It will bring its store count down to 82 showrooms.

Earmarked for closure are units in East Kilbride and Dundee, Scotland (16 March), following by Birmingham Fort and High Wycombe (23 March), Huddersfield (5 April), and Croydon and Sutton Coldfield (6 April).

Each has been deemed “no longer commercially viable” by the retailer.

However, on the flip-side, it said there are plans to open a new store in Harrogate in the spring “to accommodate consumer demand [there]”. Also, a scheduled number of branches earmarked for renovation will go ahead in the coming year.

On the impending redundancies, Anna Blackburn, managing director of Beaverbrooks, told The Sun newspaper: “We aim to retain as many colleagues as possible within other Beaverbooks stores or the wider business, and are working closely with each individual affected to provide them with other options for their specific needs, supporting them with their next steps whatever they may be.”

However, there was no mention of whether the current crop of closures will be Beaverbrooks’ last.
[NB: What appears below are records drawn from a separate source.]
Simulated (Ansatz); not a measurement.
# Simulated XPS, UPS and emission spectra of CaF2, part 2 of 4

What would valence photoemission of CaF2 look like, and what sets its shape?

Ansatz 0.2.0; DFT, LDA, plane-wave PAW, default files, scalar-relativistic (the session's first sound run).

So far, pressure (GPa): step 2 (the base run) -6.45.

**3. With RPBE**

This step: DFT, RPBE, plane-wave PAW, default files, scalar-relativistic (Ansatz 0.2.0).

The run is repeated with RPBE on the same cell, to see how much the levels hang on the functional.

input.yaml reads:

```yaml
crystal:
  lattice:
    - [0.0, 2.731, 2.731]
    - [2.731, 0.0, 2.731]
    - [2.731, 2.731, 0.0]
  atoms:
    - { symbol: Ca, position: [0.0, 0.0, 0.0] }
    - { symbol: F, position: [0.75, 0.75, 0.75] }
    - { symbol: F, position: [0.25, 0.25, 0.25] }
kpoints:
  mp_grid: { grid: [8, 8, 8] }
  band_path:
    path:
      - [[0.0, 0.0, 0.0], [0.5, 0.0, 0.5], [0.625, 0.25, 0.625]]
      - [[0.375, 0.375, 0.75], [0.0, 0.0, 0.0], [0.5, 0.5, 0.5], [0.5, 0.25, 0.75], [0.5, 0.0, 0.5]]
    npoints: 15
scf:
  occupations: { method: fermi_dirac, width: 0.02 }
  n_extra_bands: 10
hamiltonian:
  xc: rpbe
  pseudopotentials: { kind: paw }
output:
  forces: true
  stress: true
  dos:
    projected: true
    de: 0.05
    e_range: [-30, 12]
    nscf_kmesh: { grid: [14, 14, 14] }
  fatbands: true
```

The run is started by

According to its most recent financial report for the 53-week period ended 2 March 2024, profits had fallen “considerably” with the accompanying Companies House statement in September saying: “Despite increasing turnover and market share, profitability for the period was reduced considerably which reflects significant and broad increases in costs.”

It added: “We have also continued to invest in our core infrastructure (people, property, and systems) to protect and strengthen the business for future growth. As a result depreciation has also risen reflecting the high levels of investment in recent years.”